LINCOLN (AP) — A harsh summer drought that threatened Nebraska farms and ranches has prompted lawmakers to take a fresh look at climate change, an issue that has gotten little traction in the Legislature.
A bill that would launch a state review of climate change and its possible impact on life in Nebraska advanced out of a committee last week and is on pace to be debated this year.
Sen. Ken Haar's proposal would direct the state's climate assessment commission to draft a report for lawmakers and the governor. Haar, a widely known environmental advocate in the Legislature, has chosen the measure as his priority bill for the session, which increases the odds that lawmakers will debate it.
“We've never really had the discussion in the Legislature, and I don't know how it's going to turn out,” said Haar of Malcolm, Neb.

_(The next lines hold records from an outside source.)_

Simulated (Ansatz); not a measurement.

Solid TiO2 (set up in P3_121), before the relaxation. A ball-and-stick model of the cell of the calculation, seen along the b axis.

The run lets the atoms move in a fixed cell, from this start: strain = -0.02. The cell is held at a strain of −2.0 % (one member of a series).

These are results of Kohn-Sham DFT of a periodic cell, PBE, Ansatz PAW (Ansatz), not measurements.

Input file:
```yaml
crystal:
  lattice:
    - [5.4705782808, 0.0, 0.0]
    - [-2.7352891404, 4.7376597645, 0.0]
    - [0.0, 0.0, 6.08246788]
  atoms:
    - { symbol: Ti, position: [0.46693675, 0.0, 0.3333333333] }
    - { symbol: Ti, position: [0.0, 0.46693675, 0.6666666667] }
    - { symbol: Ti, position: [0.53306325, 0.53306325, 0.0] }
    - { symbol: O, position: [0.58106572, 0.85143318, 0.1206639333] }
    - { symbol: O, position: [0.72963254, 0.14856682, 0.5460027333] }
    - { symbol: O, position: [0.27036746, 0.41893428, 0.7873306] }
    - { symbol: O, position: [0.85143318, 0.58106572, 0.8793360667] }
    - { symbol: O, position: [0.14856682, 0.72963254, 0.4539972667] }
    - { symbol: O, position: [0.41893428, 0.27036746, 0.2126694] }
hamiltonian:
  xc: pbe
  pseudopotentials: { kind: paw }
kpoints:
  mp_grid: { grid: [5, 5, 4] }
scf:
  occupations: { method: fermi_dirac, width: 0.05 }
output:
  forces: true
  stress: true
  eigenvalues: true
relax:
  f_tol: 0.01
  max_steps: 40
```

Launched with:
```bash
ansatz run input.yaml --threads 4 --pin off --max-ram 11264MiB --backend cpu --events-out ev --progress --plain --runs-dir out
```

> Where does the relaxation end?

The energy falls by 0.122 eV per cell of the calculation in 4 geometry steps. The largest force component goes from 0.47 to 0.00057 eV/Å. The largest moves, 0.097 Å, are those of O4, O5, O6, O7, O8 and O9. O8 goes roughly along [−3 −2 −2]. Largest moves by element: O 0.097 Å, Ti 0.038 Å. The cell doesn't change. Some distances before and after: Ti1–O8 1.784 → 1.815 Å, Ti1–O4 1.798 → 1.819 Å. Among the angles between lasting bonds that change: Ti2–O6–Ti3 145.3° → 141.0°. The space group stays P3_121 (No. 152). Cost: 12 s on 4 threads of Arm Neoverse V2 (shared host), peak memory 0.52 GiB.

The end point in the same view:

“What we want to ask is, 'What does science say?' We have to make our own choices in this state, but climate change will likely have an impact on the temperature in Nebraska and the water that we get from the Rockies.”
Scientists agree overwhelmingly that global climate change is under way and will most likely accelerate and that human activity is a significant contributor. Temperatures in the central United States are expected to rise by 4 to 10 degrees Fahrenheit by the end of the century.
For Nebraska, the higher temperatures will probably translate into a more arid climate with heavier but less frequent rainfall, said Clinton Rowe, a University of Nebraska-Lincoln professor and climatology expert.
“That's not really what agriculture wants,” Rowe said. “They want a nice, gentle, steady rain. Farmers, water resource managers and people like that — they're the ones who are going to feel the impacts.”
Under Haar's proposal, the state climate committee would look at the effects of climate change on Nebraska. Committee members would draft a report on the state's climate patterns, as well as on the possible impacts on agriculture, water, wildlife, ecosystems, forests and outdoor recreation.
The committee would release an initial report in September 2014 and present a final report to lawmakers and the governor by December 2014.
The bill would also add a state climate expert to Nebraska's Climate Assessment Response Committee. The committee was formed in 1991 to help Nebraska plan and respond to droughts.
That new member would come from the High Plains Regional Climate Center, part of UNL, which gathers climate data from across the Plains.
The climate committee's current membership includes livestock and crop producers, Nebraska agency directors, a staffer from the governor's policy research office and the chairmen of the Legislature's Agriculture and Natural Resources Committees.
Climate change remains a divisive political issue, but the bill's supporters said recent massive wildfires and last summer's drought have raised new awareness among a growing number of farmers.
“We know that things are changing,” said John Hansen, president of the Nebraska Farmers Union. “We've moved past the discussion about whether or not something is happening.
“What we want are the simple, practical resources that we need to deal with the very real impact on agriculture.”
Hansen pointed to the impact of the summer drought, which created a severe hay shortage for cattle ranchers and contributed to massive summer wildfires.
The Legislature's Agriculture Committee advanced the bill last week on a 6-0 vote. Sens. Ken Schilz of Ogallala and Dave Bloomfield of Hoskins were counted as present but not voting.
The Agriculture Committee included an amendment that would require the climate committee to deliver “overarching recommendations” on climate change but that stripped wording that would have mandated a long-term plan to prepare.
Schilz, the committee's chairman, said he hadn't yet decided whether to support the bill. He said he had concerns that the committee report might be used to “make a statement” about the environment, which could end up hurting agriculture.
A 2006 United Nations report, “Livestock's Long Shadow,” found that livestock accounted for 18 percent of the world's greenhouse gases — a larger contribution than that of transportation.
Schilz, a cattle feeder and farmer, said he wasn't yet convinced that weather shifts reflected climate change: “If they're going to come out with some crazy notion that you can't feed cattle in Nebraska anymore, then I have a big problem with that.”